That's why I wasn't surprised to see this article on Page 1, above the fold. The article is about how the U.S. military covertly pays Iraqi newspapers to publish favorable stories about the war effort. You can agree or disagree with the military's use of propaganda during a war, but some of the reporting in this article is a joke, particularly considering the paper's own bias. The Times states,
"Many of the articles are presented in the Iraqi press as unbiased news accounts written and reported by independent journalists."
Talk about the pot calling the kettle black. For those of us treated to daily doses of the LA Times, this sentence could easily read, "Many of the articles are presented in the LA Times as unbiased news accounts written and reported by independent journalists."

Here's another laugher:
"Though the articles are basically factual, they present only one side of events and omit information that might reflect poorly on the U.S. or Iraqi governments, officials said."
I couldn't have described the "reporting" at the Times better...in reverse. Anything to harm the Bush administration--from the negatively declarative headlines, to the breakneck speed in which they brush past the positive news to quote what "critics of the administration say..." (these critics are virtually always anonymous, of course). At least the Times grudginly admits that the military's articles are factual before immediately proceeding to discount them.

This is not just one article. This happens everyday in the Times. In fact the aforementioned study reportedly took into account news articles (it excluded op-ed pages) over the past 10 years and found,
"Of the 20 major media outlets studied, 18 scored left of center, with CBS' "Evening News," The New York Times and the Los Angeles Times ranking second, third and fourth most liberal behind the news pages of The Wall Street Journal."

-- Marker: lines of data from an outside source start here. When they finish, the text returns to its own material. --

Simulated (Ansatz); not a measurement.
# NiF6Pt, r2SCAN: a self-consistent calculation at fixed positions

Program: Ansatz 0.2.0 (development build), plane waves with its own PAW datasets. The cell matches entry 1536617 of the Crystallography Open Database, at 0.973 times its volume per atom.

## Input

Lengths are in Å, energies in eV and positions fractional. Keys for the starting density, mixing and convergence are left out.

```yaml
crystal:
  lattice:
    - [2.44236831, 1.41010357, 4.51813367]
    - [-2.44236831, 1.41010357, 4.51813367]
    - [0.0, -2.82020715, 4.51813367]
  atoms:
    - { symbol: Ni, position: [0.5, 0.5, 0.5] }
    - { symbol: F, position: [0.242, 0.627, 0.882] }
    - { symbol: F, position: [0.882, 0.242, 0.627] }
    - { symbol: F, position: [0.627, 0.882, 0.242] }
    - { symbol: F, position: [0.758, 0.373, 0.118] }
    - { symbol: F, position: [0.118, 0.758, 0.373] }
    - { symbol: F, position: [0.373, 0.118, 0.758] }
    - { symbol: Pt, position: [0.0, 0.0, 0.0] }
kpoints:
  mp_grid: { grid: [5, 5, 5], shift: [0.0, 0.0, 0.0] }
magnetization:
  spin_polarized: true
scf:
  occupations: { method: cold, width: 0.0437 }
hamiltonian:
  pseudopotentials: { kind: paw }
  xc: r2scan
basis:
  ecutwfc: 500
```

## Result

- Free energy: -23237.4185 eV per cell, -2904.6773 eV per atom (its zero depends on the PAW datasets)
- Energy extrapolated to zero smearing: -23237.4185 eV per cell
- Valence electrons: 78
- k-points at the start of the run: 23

Look. I don't care if the Times has a liberal op-ed page. I just expect to see it on the op-ed page, not on the front page under a thin disguise of news reportage. Just report the facts and quit insidiously shading the meaning and context in an attempt to tell me what I should believe about them. It's disengenuous for a professional organization like the LA Times to claim that they are providing objective news when it's so shamelessly biased. What an embarrassment.